The project, in partnership with Cambridge-based technology firm Telensa includes monitoring of gully, highway wind, traffic analytics, wast bin and air quality.

The councils say it is not just about the operational benefits, as infrastructure monitoring builds up a vast data set that can be used to spot trends across departments, leading to better decision making and more joined-up working. 

The councils are currently assessing the suitability of three sites in Hertfordshire and Essex towns. The pilot will run initially for two months.

Cllr Ian Grundy, Essex County Council Cabinet Member for Highways, said, “I am extremely excited about the benefits this trial offers by using technology to deliver more for less for our residents.  We currently rely on inspections and residents reporting issues, like blocked gullies, to us across more than 5,000 miles of roads in Essex.
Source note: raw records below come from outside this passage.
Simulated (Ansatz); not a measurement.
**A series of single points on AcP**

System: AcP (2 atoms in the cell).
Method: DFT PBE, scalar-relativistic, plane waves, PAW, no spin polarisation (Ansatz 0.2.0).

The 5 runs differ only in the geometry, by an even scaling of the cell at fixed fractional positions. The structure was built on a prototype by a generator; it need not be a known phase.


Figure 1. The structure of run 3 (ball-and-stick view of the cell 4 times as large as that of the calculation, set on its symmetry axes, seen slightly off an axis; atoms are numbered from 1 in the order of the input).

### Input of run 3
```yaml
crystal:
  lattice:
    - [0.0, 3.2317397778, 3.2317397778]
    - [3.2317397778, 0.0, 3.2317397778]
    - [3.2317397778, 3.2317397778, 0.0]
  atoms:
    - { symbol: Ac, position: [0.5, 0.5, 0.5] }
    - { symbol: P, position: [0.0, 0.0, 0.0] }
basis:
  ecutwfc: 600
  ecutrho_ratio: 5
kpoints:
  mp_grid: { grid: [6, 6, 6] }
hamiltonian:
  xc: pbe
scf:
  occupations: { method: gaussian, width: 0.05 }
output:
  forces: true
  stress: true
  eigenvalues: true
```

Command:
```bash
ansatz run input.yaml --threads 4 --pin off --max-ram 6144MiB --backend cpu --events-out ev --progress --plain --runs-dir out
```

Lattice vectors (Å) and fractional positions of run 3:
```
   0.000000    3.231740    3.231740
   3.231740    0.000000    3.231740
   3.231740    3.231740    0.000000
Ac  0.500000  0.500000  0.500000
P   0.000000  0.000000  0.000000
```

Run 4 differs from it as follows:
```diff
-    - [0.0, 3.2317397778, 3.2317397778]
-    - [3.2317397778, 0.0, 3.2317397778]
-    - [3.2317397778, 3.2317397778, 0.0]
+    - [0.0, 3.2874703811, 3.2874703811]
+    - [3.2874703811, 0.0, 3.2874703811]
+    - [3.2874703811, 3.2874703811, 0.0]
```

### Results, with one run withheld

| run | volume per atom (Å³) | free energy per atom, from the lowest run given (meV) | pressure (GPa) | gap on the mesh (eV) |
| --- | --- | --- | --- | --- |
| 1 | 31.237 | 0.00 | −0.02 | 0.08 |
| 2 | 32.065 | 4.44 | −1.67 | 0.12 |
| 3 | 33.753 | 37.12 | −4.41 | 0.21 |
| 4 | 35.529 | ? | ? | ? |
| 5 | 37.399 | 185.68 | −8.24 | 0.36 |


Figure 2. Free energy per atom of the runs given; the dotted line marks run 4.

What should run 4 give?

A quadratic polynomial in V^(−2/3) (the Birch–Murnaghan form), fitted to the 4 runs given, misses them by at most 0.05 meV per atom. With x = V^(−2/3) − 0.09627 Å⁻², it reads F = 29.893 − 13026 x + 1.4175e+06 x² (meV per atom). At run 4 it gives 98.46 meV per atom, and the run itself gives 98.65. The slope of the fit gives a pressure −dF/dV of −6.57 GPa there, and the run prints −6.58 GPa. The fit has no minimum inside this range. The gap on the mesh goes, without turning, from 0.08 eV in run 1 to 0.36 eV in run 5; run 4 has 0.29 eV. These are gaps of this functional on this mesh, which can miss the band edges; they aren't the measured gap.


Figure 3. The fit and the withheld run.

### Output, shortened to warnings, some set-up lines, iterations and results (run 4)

 “The potential to monitor issues remotely will not only save taxpayers money, it will also improve our reaction times and allow us to fix issues before they become a problem.

“Last summer we became the first authority in the country to install ‘smart’ streetlights which offer the potential to monitor pollution, create Wi-Fi hotspots and even guide driverless vehicles in the future. These are now being rolled out across Essex by Ringway Jacobs crews and we believe this work will really complement the smart city partnership work we are doing with Hertfordshire County Council and Telensa.”

Ralph Sangster, Executive Member for Highways at Hertfordshire County Council, said, “Smart technology is becoming an essential tool in delivering a high quality highways services and “Safe Smart” is an exciting opportunity to trial a modern technology which reinforces Hertfordshire County Council’s ongoing commitment to maintain and improve roads for the benefit of all Hertfordshire residents.

We have already converted around 65,000 of our street slights to LED and are in the process of converting the remainder, some 50,000, by March 2020. These LED lights are controlled by a wireless Central Management System (CMS), which detects faulty lights and enables changes to be made to light settings with the flick of a switch at a central point. Therefore many faults will be resolved before anyone notices. LEDs not only use much less energy but also emit less CO2 than conventional lamps, helping to cut the county council’s carbon tax contribution.”

Will Gibson, founder and Chief Commercial Officer at Telensa, added, “Hertfordshire and Essex are pioneers of smart street lighting, and between them already use Telensa technology to control 250,000 streetlights.  This project will show the community and financial benefits unlocked by adding new sensor applications to the Telensa streetlight network.”

Full details of the work includes:

  • Gully monitoring: blocked street drains (gullies) cause flooding, and monitors can alert and even predict problems before they cause a flood.
  • Highway wind monitoring: instantly alerts the highways team of high winds or gusts, and builds a data set that helps to predict dangerous local driving conditions.
  • Traffic monitoring and analytics: from dimming unnecessary streetlighting on empty roads to understanding local traffic patterns.
  • Waste bin monitoring: enables cleaner streets through more responsive collections, and helps make sure there is enough capacity where it is needed.
  • Air quality monitoring: provides street-by-street measurement of air quality to complement the broad picture provided by existing monitoring stations.